Wow, great work caffeine. I have some things to add.
Free-form has better stats than stacking for tetrises, but you neglected to mention line-clear delay, which exists in many Tetris games. Line clear delay is one of the biggest reasons to go for all Tetrises with no skimming.
I've talked about this before on chats and stuff, but when your goal is to make a 40-lines
record, it doesn't really matter how many times you fail. For this reason, even if you can't pull it off once in a hundred times, you can just think of all of those as practice. Keep shunning hold and stacking the best way you can unless it presents a problem for you processing-wise.

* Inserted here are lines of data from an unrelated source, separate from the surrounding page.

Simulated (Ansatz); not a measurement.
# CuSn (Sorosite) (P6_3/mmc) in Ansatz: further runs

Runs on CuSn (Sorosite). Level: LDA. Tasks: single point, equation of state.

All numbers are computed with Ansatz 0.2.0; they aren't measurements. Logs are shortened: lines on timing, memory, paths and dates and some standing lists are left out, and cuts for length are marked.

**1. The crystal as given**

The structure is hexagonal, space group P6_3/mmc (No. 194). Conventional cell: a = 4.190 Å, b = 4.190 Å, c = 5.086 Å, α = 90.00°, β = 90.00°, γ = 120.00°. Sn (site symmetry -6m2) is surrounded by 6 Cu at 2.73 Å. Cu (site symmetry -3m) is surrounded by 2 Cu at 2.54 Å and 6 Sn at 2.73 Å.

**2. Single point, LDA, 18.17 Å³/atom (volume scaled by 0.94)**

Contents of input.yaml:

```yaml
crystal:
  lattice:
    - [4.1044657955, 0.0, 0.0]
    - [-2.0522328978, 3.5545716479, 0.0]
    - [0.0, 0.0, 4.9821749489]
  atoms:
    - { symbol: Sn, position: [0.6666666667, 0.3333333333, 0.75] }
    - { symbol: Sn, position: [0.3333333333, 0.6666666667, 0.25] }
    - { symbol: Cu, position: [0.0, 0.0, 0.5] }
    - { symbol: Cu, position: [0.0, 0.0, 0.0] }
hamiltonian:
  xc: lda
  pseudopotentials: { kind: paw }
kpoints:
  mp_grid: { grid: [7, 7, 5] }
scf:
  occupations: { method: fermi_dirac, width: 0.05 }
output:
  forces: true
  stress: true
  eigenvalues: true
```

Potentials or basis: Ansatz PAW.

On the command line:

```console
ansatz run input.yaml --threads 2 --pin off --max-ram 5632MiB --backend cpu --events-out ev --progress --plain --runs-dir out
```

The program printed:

And processing is the other reason that what you termed free-form stacking is maybe not as good as its stats claim. I can't quite put my finger on it, but I've always found it to be harder / slower to play that way. I suspect it has something to do with visual perception; dropping pieces and having some of them disappear somehow makes it harder to re-orient, even though the stack shape is no different than if the lines didn't go away. On top of that, there's vertical distance to look between your next pieces. I won't count soft drop speed here since I am talking about the optimal 40-lines game. It may very well be that this, like 6-3 stacking, is just something that can be "gotten over" with practice and work, but I don't know that it would be worth it even if you could do it fluidly... and there's something rather more satisfying about spamming Tetrises anyway

Anyway, it would be interesting to see if someone could get good enough at the non-standard "free-form" style play to make significant 40-lines progress, but even your own measurements seem to suggest that 6-3 with just tetrises beats it.
With regards to multiplayer, consistency becomes more important than speed, but on the other hand you aren't stacking 40 lines off the bat. A better argument against using this in multiplayer is that Tetris starts are the least efficient and you'd probably benefit more from learning other openings.